All my life I’ve loved all kinds of animals but the creatures that hold the biggest space in my heart are insects.
This may be a bit unusual seeing as most people are quite deterred from them, but I personally find them fascinating and beautiful creatures, small yet complex compared to vertebrates. Which is why when Ernesto mentioned that tweets were like butterflies in this week’s DITA lesson I found myself resonating so strongly with the concept. It opened my eyes to view tweets in a completely different and almost natural way than before.
This week we created an app used to collect and archive tweets using keywords and hashtags, we’ve used TAGS, an application created by Martin Hawsey, Twitter Search API to compile all the tweets including the tag #citylis. The exercise taught me how data could be visualised and I’ve learnt several things such as top tweeters and subjects related to them. It’s interesting to see how data could be generated using apps and I wonder how it could be used to aid further research.

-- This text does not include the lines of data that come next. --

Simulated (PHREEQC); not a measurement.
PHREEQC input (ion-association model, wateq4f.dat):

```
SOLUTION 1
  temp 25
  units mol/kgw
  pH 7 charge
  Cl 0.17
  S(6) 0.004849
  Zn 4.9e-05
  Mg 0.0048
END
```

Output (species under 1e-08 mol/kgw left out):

When I read Ernesto’s articles on Twitter being used for public evidence and archiving and storing data sets, I started to understand the importance of twitter data being used in research especially in understand today’s trends. Tweets are already recognised to contain significant information about today’s culture and even the Library of Congress now holds an archive of tweets from 2006-2010. In regards to the ethics behind how to use twitter data, I find that scientists should have the right to use data made available to the public as they would in any public situation where data would be gathered. I think Caitlin M. Rivers’s report on ethical standards when using big data does outline how we should treat datasets while respecting privacy and it works just as most ethical standards for scientific research would.
Tweets are like butterflies in more ways than one: they’re small, numerous and contain huge amounts of data important for study, and unless scientists are able to collect samples you can not be expected to learn more about the subject that’s been studies. It has proven its use in past studies such as the one made by JISC relating to the London riots which I find this a particularly interesting example as it does dismiss original ideas relating to the use of social media using data collected from them. It’s important that we study social network data when understanding today’s culture as it plays such an integral part of people’s lives today that it would be irrational not to take it into account.
To conclude, I’ve decided to rename this blog title to lepidoterans, the taxonomic order of butterflies and moths, to respect this metaphor which joins together two things that I love dearly. I think that if tweets are butterflies than we are the information entomologists that study them!